Your Best Engineers Aren’t Always Coding (And That’s a Good Thing)
I see it every week: An engineer apologizes for “not getting enough done” because their commits are down. Instead, they spent time mapping user journeys, updating docs, or joining a feedback call. They feel like they wasted time.
This mindset hurts teams. It trains engineers to measure value in lines of code, not in outcomes. Shipping fast feels good—until you ship the wrong thing, or no one can use what you built, or the next team spends a day untangling your code.
Here’s the reality: Building great products means spending time away from the IDE. Product discovery, planning, debugging real user pain—these are where impact happens. Every useful doc, every clear ticket, every hour understanding the user is a multiplier on future work.

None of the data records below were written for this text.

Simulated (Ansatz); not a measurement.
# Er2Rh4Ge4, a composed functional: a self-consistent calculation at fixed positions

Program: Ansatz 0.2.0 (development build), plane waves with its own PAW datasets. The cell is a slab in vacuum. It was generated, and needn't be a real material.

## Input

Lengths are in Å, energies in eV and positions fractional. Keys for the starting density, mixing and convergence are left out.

In my teams, I treat these activities as first-class work. You join a user interview or clarify a messy spec? That’s progress. You write documentation that unblocks someone next quarter? That’s real output. Some of the best product breakthroughs started with devs asking basic product questions outside a sprint meeting.
You won’t build a high-performing team by pushing everyone to code all day. You get there by helping engineers own the product, not just the codebase. You support them when they solve the right problems—not just code faster.
If you want impact, stop counting commits. Start counting solved problems. Your best engineers already do. Support them in that, and you’ll see the real work get done.